Chalky downland soil is not in itself productive agriculturally but, historically, the addition of dung from sheep grazed when not cropping has significantly improved fertility. The use of sheep as ‘moving dunghills’ that trod in their own manure came early to the Downs. Managed together, the downland, arable and river meadows of the Cuckmere offered a sustainable existence to the first farmers. There are still traces of ancient land divisions running on an east/west axis down the sides of the Cuckmere Valley. Each broad strip includes downland grazing, more fertile land on the foothills (where the chalky soil has benefited from centuries of topsoil washed down from the hills), and riverside meadows. This ‘linear landscape’ may have its origins in the Bronze Age.

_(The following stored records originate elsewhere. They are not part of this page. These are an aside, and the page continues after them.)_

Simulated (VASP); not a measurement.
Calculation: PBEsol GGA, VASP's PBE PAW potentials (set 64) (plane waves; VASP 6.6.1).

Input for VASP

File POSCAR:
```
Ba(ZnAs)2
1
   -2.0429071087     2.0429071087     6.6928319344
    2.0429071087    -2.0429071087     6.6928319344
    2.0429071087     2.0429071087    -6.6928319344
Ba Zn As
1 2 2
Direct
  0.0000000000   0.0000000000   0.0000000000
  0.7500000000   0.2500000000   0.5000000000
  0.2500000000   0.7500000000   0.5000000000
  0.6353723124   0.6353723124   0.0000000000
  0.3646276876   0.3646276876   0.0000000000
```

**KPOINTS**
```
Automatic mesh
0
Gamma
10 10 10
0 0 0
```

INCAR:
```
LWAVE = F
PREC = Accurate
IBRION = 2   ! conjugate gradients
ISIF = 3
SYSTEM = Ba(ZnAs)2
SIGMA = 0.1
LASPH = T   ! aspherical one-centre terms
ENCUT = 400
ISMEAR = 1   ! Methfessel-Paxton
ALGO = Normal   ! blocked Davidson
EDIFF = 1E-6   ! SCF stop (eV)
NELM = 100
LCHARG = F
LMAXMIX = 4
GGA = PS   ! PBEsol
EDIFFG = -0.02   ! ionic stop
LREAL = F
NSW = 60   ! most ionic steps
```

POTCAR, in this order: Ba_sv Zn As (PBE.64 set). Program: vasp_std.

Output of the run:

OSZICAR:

From the Middle Ages, however, economic drivers saw a move away from this small-scale, mixed model of farming on the Downs. Over the centuries there were frequent changes back and forth between arable and pasture. During the 1300s the Downs were converted from arable land to sheep pasture as the Continental demand for wool and woollen goods grew. At the end of the eighteenth century demand for grain, created by the Napoleonic Wars, resulted in large areas of the downland being ploughed up again. The repeal of the Corn Laws in 1846 encouraged many farmers to revert back from arable to grass, and so the chalkdown grasslands increased in size. Many that exist today date back to these changes in the mid-nineteenth century. Imports of cheap wool and mutton from New Zealand towards the end of the 1880s made sheep farming less profitable and by the time of the First World War sheep numbers were down to about a third of their original levels. The reduction in grazing allowed the encroachment of scrub, mainly gorse, elder and bramble. The need for cereals in the First and Second World Wars resulted in more downland being ploughed, and in 1945 government grants providing subsidies for cereal farming further impacted many remaining areas of old chalk grassland. After the First World War, cheap artificial fertilisers meant that cereal growing on even the poorest land became more profitable than rearing sheep. Chalk grasslands began to disappear except on the steeper slopes which were impractical to plough. Without a grassland phase between ploughs, soil on the cultivated parts of the Downs became heavily degraded turning into dustbowls during the droughts of the 1970s. Scrub invasion on the remaining grassland slopes continued during the post-war period due to reduced grazing and the decimation of the rabbit population from 1953 with the arrival of myxomatosis.
In 1947 the South Downs was among twelve areas recommended for designation as a national park in England. In 1956 the National Parks Commission noted extensive damage to the chalk downland from cultivation and voted against further work on designation, despite their stated aim of protecting what remained. It did, however, recognise the ‘great natural beauty’ of the area and in 1966 designated the Sussex Downs an Area of Outstanding Natural Beauty (AONB). Along with East Hampshire AONB, this formed the basis of the South Downs National Park (SDNP), finally designated in 2010, making it England’s newest national park. The SDNP has a statutory duty to ‘conserve and enhance the natural beauty, wildlife and cultural heritage of the area’. Chalk grassland now covers just four per cent of the Park’s area and the Park Authority is working with a range of local farmers, land managers and environmental partners to protect what remains and reverse the decline of recent decades.
Each year volunteers clear invasive scrub and collect local grassland seeds to propagate. In sensitively grazed areas of chalk grassland you can now find up to forty species of flowering plants in one square metre during the spring and summer, and over thirty species of butterfly can be on the wing at any given time. One of the most treasured inhabitants of the South Downs, the brilliantly coloured Adonis Blue butterfly, has made a recovery. The caterpillars feed on the leaves from just one plant, the Horseshoe Vetch, and the adult butterflies lay their eggs under the plant’s leaves. Like most of the other small wildflowers that brighten the grasslands, Horseshoe Vetch benefits from the short turf created by grazing sheep as this keeps the longer grasses in check that would otherwise eclipse its struggle for nutrients and sun. However, grazing must be intermittent and at different times each year, so the new emerging seedlings have a chance to mature. Greatly declined species such as the Duke of Burgundy butterfly also benefit from mixed patterns of interrupted grazing. This gives its caterpillars a chance to feed on the leaves of Cowslip, so-called as they tend to germinate in the exposed soil created by cow’s hooves slipping in open pasture. Again, cowslips can only flourish if grazing is not continuous or at the same time each year.
Areas of chalk grassland can be found at Lullington Heath, Deep Dene and Windover Hill, as well as on the Cuckmere Valley slopes near High-and-Over and at Exceat.